Continuing our focus on student life this week we have an interview with Dr Francis Halsall, lecturer in modern and contemporary art and director of the MA in Art in the Contemporary World at the National College of Art and Design.
How long have you been at NCAD?
About five or six years. I studied History of Art at Glasgow and I was there for ten years. I was in the process of completing my PhD in History of Art and I got a job in Cork, teaching in what was the new History of Art department. That was ten years ago. I hadn’t finished my PhD and it was too good an offer to turn down because jobs are really difficult to find. From there, I got a job in Limerick School of Art and Design, then returned to teach in UCC. Following that, I started part-time at NCAD where a full-time permanent job came up. I moved up here and that was that.
Is there anything you wish you’d known about academia before you went into it?
How tough it is. I just got incredibly lucky though as I did have some teaching experience, but I sort of fell into it. If I’d had a bit more savvy, I would have realised it was going to be very tough. But maybe that was a good thing, because if I’d known I might have given up. Art history is a very traditional discipline and there are no jobs.
What is your favourite and least favourite part of the day job?
People think I’m a teacher, but there are three elements to what I do: teaching, administration and then my own research. All those parts could be full-time jobs, each one is never-ending and could take up all of your time. I like teaching the most. I’m very involved in an MA programme and I like MA teaching and PhD teaching. I used to be a civil servant, so I can do it, but I really hate administration and the job is becoming more administrative. Some people love it, but it’s not for me.
You did Art History, do you get to do much research in that area now?

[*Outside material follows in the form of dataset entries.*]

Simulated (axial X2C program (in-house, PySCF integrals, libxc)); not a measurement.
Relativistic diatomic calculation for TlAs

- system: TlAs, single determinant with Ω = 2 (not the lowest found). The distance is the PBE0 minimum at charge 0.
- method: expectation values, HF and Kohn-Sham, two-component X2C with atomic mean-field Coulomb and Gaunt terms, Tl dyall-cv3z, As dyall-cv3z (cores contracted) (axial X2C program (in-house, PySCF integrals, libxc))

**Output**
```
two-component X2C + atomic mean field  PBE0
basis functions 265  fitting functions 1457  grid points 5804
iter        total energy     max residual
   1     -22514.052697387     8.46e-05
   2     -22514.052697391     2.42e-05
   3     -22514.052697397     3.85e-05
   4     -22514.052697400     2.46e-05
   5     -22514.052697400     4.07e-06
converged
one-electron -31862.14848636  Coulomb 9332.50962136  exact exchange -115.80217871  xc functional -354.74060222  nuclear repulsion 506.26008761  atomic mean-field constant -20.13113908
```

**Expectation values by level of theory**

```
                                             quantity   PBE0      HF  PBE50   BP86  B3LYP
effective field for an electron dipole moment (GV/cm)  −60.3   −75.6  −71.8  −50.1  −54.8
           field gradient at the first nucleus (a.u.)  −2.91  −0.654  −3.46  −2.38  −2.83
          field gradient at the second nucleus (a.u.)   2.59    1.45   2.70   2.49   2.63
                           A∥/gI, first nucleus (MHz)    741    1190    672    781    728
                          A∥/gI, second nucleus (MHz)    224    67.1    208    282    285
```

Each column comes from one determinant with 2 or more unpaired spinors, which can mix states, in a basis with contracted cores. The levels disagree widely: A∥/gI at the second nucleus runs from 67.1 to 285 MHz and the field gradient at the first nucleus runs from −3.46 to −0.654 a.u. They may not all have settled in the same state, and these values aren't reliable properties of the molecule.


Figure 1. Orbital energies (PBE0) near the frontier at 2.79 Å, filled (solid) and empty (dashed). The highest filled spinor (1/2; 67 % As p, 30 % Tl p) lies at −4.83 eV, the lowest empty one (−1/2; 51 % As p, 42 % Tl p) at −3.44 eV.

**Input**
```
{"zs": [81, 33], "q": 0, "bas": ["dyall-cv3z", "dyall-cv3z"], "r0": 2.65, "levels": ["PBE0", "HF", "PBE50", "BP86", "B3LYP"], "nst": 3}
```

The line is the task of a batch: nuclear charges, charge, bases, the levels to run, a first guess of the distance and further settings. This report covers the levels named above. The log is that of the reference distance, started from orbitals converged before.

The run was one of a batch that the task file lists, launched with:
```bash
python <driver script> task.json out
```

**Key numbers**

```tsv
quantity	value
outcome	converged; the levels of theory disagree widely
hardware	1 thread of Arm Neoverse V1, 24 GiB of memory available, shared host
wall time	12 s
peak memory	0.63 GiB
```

I look more at contemporary art now, which art historians might not usually. The last couple of years, through book projects, conferences and so on, I’ve worked with philosophers and that’s where my other interest lies. My current research is based more in philosophy: aesthetics, philosophy of art, phenomenology, systems. I’m very lucky, because if I was in a History of Art department, there would be a huge amount of pressure to do a certain type of research. There’s more freedom here in the art school which is brilliant.
You’re not from here originally, so you have the experience of moving to Dublin. Is it a difficult city to get to know?
I thought it was before I moved here. It didn’t make sense. But actually its size is really good. In terms of the art scene, it’s really good, especially at MA level. This is a capital city, so if any artists or curators or art historians or theorists are coming through the city to work in any of the galleries or such, we usually get a chance to talk to them. Through the MA we have relationships with many of the galleries in Dublin and that’s really good about the city. Without being cliquish, the community is closely knit and everyone knows one another. There’s a sense of collaboration in the art scene, it’s very co-operative. It means students get a lot of opportunities, more than they would in a bigger city.
In terms of the horizon for art students, is it tough? Do graduates get to work within the field or the discipline they studied?
This is not unique to art students. English literature students are not becoming novelists. Of the thirty or forty people in my History of Art class at undergrad, only two of us are now art historians. When it comes to the undergraduate fine art degree, it’s always been the case that most won’t become artists. But I don’t see that as a bad thing. The art education is great, it allows you to become a creative thinker. It allows you to manage projects, to deal with people, it fosters visual literacy and it makes people culturally aware. Very few undergraduate degrees are vocational anyway and as a general foundation for someone who will be a participating member of society, the art degree is brilliant. Some people are becoming artists, but that doesn’t really matter. People come out and work in galleries, for art companies, in event management, in writing. Artists could be in galleries or making films, organising events or making objects. So when students are engaging in contemporary practice, they’re engaging in all of the different modes of contemporary cultural production.
We had a four year degree, but as of three weeks from now, the undergraduate will be a three year degree with the understanding that it will be coupled with a two year postgraduate. Because it’s being shaken up, it means we really have to consider what the undergraduate degree is for – it’s not merely to produce workers and I think that’s a really good and positive thing about the arts education. The idea that there is a benefit to the education itself is something we need to hold on to. It’s not merely about entering into a specific profession but more so about creating innovative, thoughtful, active citizens.
What about people who are starting? Anything particular to bear in mind?
I probably shouldn’t admit this because I’m a lecturer, but the most important things I learned in college were from the other students. The more you put into it, the more you get out of it. Students can be a little passive, they expect to be told things. There’s a shift from school to university, you’re not just being taught, you’re learning. It’s a privilege and an opportunity. It’s a great time to experiment with ideas, with lives, with all sorts of things. The students who throw themselves into the process of experimentation get the most out of it. The more you engage, the more you get out of it.